Local blacksmith John Burtner has rented shop space at the park for the past two years. Burtner uses a modified methane furnace to heat his metal at temperatures higher than 2,000 degrees. He says his energy source is part of the marketing appeal of his final product.

“As far as I know, I’m the only blacksmith that uses landfill gas to forge,” Burtner said. “I make sure when I show in a gallery to let people know it’s a green energy product, and it’s a huge selling point.”

The green energy park is also an example of how county government can attract state money by taking a risk. Methane levels in the county’s landfill were dangerously high. It would cost $400,000 to simply remediate the problem. Instead the county put that money toward a more ambitious project.

“We were going to have to spend money one way or another, and I’d been studying methane uses for some time,” said County Manager Ken Westmoreland. “The technology had changed to open up the possibility for small landfills.”

Jackson County followed in the footsteps of a similar project at a landfill near Burnsville, another small mountain town.

Since its opening, the park has landed more than $600,000 in state and federal grants, including $140,000 from the State Energy Office and $120,000 from the N.C. Rural Center.

When the park first began tapping its methane reservoirs, Muth estimated there was a 25-year supply of gas. Westmoreland said last week there’s enough methane now to tap 10 more wells. The county is currently in the process of adding a pottery studio at the complex that will require more energy to heat the kilns.

N.C. Rep. Phil Haire, D-Sylva, said the park showed how the region is working to implement Perdue’s push towards a renewable energy economy using local, state and federal dollars.

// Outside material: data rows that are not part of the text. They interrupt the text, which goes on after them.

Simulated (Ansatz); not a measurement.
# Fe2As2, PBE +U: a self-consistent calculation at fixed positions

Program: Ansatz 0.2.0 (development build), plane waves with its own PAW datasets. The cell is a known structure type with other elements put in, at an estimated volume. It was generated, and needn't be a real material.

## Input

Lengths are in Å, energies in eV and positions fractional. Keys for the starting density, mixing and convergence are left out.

“In effect, we’re recycling,” Haire said.  “You couldn’t do anything with methane for years, and we started this project five years ago and now it’s creating jobs. It’s the first step towards a renewable economy.”

For County Chairman Brian McMahan, the tour was a gratifying chance to see the reward for making an environmentally sound decision.

“We had a vision when we were told by the state that we had methane levels we needed to deal with,” McMahan said. “We could have flared it off and put it into the environment, but we put our heads together and this is what we came up with.”